Dear Apple:
When you acquired NeXT, you gained access to two powerful and sibling technologies: Cocoa and WebObjects. Both are built upon stunning and advanced architectural principles, and share many concepts.
A few years later, when you introduced OS X, you promoted Cocoa as the way to build software for Mac. That’s great, because it in fact was a breakthrough compared to what we had to do before (I still remember WaitNextEvent()… ).
Probably because the web was not then what it is now, you decided to not publicly advertise and promote WebObjects, although you saw enough potential on the technology to make it the technical base for all your business. From numerous internal applications to popular industry leading services like Apple Store or iTunes Store, every dollar than gets in or out your company goes trough, at least, one WebObjects app.
This lead to a situation where you made WebObjects evolve according to your needs, barely maintaining a public functional version of the framework. Although the framework by itself is still the one with the most advanced and powerful concepts one can find, the feature gap started to show. This lead to an incredible, amazing, dedicated community to grab the task for themselves and make the work Apple should be doing, adding features, some of them essential for the success of the framework, like XHTML support or Ajax.
So, you’ve just announced WWDC 2009 today. I’m not asking for 18 WebObjects-related sessions like you had in WWDC 2000, because I know that’s unimaginable, given the importance (or lack of it) you attribute to promoting WebObjects. I know there will be one, maybe two, and if we are really lucky, three WebObjects sessions on WWDC 2009. It’s the same every year since I attend WWDC.

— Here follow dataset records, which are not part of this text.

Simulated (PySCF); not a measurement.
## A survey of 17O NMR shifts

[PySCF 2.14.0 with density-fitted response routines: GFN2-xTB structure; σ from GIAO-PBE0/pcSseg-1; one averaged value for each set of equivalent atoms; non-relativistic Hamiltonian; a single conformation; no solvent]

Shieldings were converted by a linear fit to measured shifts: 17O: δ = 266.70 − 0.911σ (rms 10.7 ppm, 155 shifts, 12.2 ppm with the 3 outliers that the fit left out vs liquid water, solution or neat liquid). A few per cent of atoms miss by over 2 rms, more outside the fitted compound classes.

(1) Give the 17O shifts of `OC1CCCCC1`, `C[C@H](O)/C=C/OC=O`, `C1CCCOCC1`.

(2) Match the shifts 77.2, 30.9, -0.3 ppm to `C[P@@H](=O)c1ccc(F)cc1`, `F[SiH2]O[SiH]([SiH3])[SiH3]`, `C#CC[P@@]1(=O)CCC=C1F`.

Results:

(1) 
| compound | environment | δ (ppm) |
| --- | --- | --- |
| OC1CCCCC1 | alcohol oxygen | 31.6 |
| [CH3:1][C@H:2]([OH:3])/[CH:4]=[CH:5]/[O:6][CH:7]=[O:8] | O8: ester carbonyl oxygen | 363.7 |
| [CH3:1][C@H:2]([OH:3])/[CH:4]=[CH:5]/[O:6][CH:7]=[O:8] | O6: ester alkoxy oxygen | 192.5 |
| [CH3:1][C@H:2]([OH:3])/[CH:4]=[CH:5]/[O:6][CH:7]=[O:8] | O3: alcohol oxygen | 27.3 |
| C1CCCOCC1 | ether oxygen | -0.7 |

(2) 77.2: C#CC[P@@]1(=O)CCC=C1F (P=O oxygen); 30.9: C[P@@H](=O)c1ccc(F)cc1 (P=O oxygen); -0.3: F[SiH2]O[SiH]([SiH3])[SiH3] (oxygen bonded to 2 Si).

But, Apple, you have to tell me… how hard is to respect an entire community, of highly competent and dedicated professionals, who use your technology for years, who kept it alive, who built extensions and IDEs that yourselves are using internally, and adding at least one fucking little reference to WebObjects on the WWDC 2009 IT page? Is it really that hard to do, specially considering you mention other web technologies that are not even made by you?
Or it’s just the iPhone that matters now?